Tecklenberg (aka Vaasili) v The the Queen

Case

[2022] NZHC 1016

12 May 2022

No judgment structure available for this case.

IN THE HIGH COURT OF NEW ZEALAND WHANGAREI REGISTRY

I TE KŌTI MATUA O AOTEAROA WHANGĀREI-TERENGA-PARĀOA ROHE

CRI-2022-488-0014

[2022] NZHC 1016

BETWEEN

JULIA ELIZABETH ELLENOR

TECKLENBERG (ALSO KNOWN AS JULIA VAASILI)
Appellant

AND

THE QUEEN

Respondent

Hearing: 10 May 2022

Appearances:

A M Courtney for Appellant C S Taylor for Respondent

Judgment:

12 May 2022


JUDGMENT OF PETERS J


This judgment was delivered by Justice Peters on 12 May 2022 at 2.30 pm pursuant to r 11.5 of the High Court Rules

Registrar/Deputy Registrar Date: ...................................

Solicitors:           Courtney Legal, Kaitaia

Marsden Woods Inskip Smith, Crown Solicitor, Whangārei

TECKLENBERG v R [2022] NZHC 1016 [12 May 2022]

[1]    Following a Judge-alone trial before Judge Orchard on 26 October 2021, the appellant, Ms Tecklenberg, was convicted of being an accessory after the fact of robbery.1 On 16 February 2022, the Judge sentenced Ms Tecklenberg to 80 hours’ community work and nine months’ supervision.2

[2]Ms Tecklenberg appeals against both conviction and sentence.

Appeal against conviction

[3]    I must allow the appeal against conviction if satisfied a miscarriage of justice has occurred in the sense of s 232(4) Criminal Procedure Act 2011, whether because the trial Judge erred in her assessment of the evidence or otherwise.

[4]    An appeal against conviction following a Judge-alone trial is conducted by way of rehearing, but it is for the appellant to show an error has been made. In assessing whether there has been an error, the appellate court must take account of any advantages the trial Judge may have had. If the challenge is to credibility findings based on contested oral evidence, an appellate court will exercise caution because of particular advantages the trial Judge derives from hearing the evidence.3

Appeal against sentence

[5]    I must allow the appeal against sentence if satisfied there is an error in the sentence imposed and a different sentence should be imposed.4 I must dismiss the appeal in any other case. The Court does not simply substitute its own view for that of the original sentencing Judge.5 Rather, it must be shown the sentence is manifestly excessive or wrong in principle.6 The focus is on the end sentence, rather than the process by which the sentence was reached.7


1      R v Vaasili [2021] NZDC 20883.

2      R v Vaasili [2022] NZDC 4094.

3      Sena v Police [2019] NZSC 55 at [38].

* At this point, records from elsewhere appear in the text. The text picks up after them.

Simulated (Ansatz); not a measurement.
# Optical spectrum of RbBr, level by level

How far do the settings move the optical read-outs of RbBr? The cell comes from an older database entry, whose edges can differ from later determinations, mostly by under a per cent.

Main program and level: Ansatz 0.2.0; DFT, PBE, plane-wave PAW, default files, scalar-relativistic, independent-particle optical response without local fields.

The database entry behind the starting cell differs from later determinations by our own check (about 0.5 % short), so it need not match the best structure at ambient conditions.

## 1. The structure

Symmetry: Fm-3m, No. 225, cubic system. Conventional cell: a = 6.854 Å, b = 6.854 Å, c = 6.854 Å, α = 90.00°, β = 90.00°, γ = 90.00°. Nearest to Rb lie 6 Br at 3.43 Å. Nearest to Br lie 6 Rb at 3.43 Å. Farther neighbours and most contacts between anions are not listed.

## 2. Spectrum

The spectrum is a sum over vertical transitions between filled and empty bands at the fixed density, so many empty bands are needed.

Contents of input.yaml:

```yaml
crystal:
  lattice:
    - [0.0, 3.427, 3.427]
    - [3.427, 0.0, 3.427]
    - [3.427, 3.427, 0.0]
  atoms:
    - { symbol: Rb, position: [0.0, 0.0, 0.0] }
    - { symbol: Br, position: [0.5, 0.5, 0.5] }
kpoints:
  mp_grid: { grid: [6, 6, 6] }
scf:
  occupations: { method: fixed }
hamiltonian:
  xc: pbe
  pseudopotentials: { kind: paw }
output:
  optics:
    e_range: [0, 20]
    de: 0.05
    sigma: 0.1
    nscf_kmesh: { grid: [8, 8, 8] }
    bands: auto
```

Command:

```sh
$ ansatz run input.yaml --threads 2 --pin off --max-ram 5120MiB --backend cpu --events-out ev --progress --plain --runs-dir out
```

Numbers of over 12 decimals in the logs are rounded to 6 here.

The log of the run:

4      Criminal Procedure Act 2011, s 250(2).

5      Tutakangahau v R [2014] NZCA 279, [2014] 3 NZLR 482 at [30].

6      Te Aho v R [2013] NZCA 47 at [30]; and Tutakangahau v R, above n 5, at [30]–[35].

7      Tutakangahau v R, above n 5, at [36].

Facts

[6]    On the evening of 13 September 2019, the complainant, M, won the jackpot ($999.90) on pokie machines at a bar in Kaitaia. Ms Tecklenberg and another person, Mr Paora, and many others were also present in the bar. The gist of evidence was that the  machine  lights  up  and  makes  a  noise  when  someone  wins.  The  gist  of  Ms Tecklenberg’s evidence was that she knew of M’s success, as would everyone present in the bar.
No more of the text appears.